His research was being done on identical twins, separated at birth. How many thousands of identical twins separated at birth could there be? I can’t imagine his test group is legion. Anyway, that’s something to think about.
Wouldn’t it be nice to be able to blame something else on our parents?
The editors of Volume III of “Public Women, Public Words,” Keetley and Pettegrew, have another idea about the factors that contribute to our deepest beliefs. They write in the introduction to the book: “One’s politics are determined by and, ultimately, confined to what one opposes; [one’s belief system] is defined in other words, in the negative” – by what we’re against, not what we’re for.

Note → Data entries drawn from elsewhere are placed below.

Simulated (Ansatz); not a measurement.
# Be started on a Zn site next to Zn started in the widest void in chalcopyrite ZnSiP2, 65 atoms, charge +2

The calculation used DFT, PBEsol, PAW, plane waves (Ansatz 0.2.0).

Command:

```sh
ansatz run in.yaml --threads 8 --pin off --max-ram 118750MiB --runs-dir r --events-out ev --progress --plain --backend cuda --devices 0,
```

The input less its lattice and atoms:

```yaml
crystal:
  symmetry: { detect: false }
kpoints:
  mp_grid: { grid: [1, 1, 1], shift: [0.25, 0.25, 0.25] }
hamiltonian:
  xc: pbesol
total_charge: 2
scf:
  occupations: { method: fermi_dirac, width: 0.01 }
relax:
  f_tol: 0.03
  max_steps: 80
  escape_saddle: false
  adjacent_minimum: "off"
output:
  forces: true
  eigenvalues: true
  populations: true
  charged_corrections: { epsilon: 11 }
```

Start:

Okay, this is getting deep, but I can’t help my mind’s twists and turns. I’m curious about how and why I’ve arrived at my political, social and religious beliefs. So where am I going with this?
Just here.
No matter which way this election goes, no matter what our theology is, no matter what we believe about social and philosophical matters, we’re going to have friends and family who are just as ardent on the other side of the fence. Does this mean somebody’s good and somebody’s bad? Does this mean somebody’s going to heaven and somebody’s going to … umm … a warmer locale? Does this mean we have to hate and demonize one another? Does this mean we can’t discuss issues without blowing up at each other with, yes, sometimes permanent alienation?
No, no, no and no.
Eric Hoffer, sociologist and writer, maintained that “the capacity for getting along with our neighbor depends to a large extent on the capacity for getting along with ourselves.” We’re quite tolerant usually of our own shortcomings and “quirks”; shouldn’t we extend that same courtesy to others? Is this not what we must do to attempt to promote civilized discourse in this “bewildering and complex” world?
“There is so much good in the worst of us, and so much bad in the best of us,” wrote Robert Louis Stevenson, “that it behooves all of us not to talk about the rest of us.”
Besides, it’s probably our mamas’ and daddies’ fault."
Labels: Mississippi, personal
3 Comments:
Just what I needed this morning. #1: I know where you get your writing skills Will :) awesome mom. #2: My mom is a writer too, with a novel under her belt, who tries as she might to make others understand this same notion and the responses to her are full of hate. so sad. Follow up to #2: why I stay away from forums. touchy. #3: We always have to look at our own shortcomings before looking at others. It should be our moral compass. #4: No matter what happens in this election. Respect for the men and women who have worked this hard to get to this place should be our number one thought. #5: No man or woman isn't fueled by love or hatred, but it's the positive support (be it love or "respect") that steers their course in the better direction. Look at our children. I can't wait to be in Oxford....... you should be so proud!!! deb :)
Thanks, Will, and thanks, Deb. I'm really, really flattered. Much love, Mom :)
Wow, I am blown away constantly by your imagery, but this post really got me!
Thanks for sharing your thoughts, I couldn't be more on the same page if I were standing next to you, typing on the same keyboard as you wrote this.
I think we all tend to get lost in the hype and drama that surrounds these elections.
We forget that we are all human, we come from the same place, we share the same life time on this planet. We are indeed a lot more a like than we are different.
What gets me, is that often times people will hold on so tightly to their beliefs and their need to be right because with out that they think they would loose a part of themselves.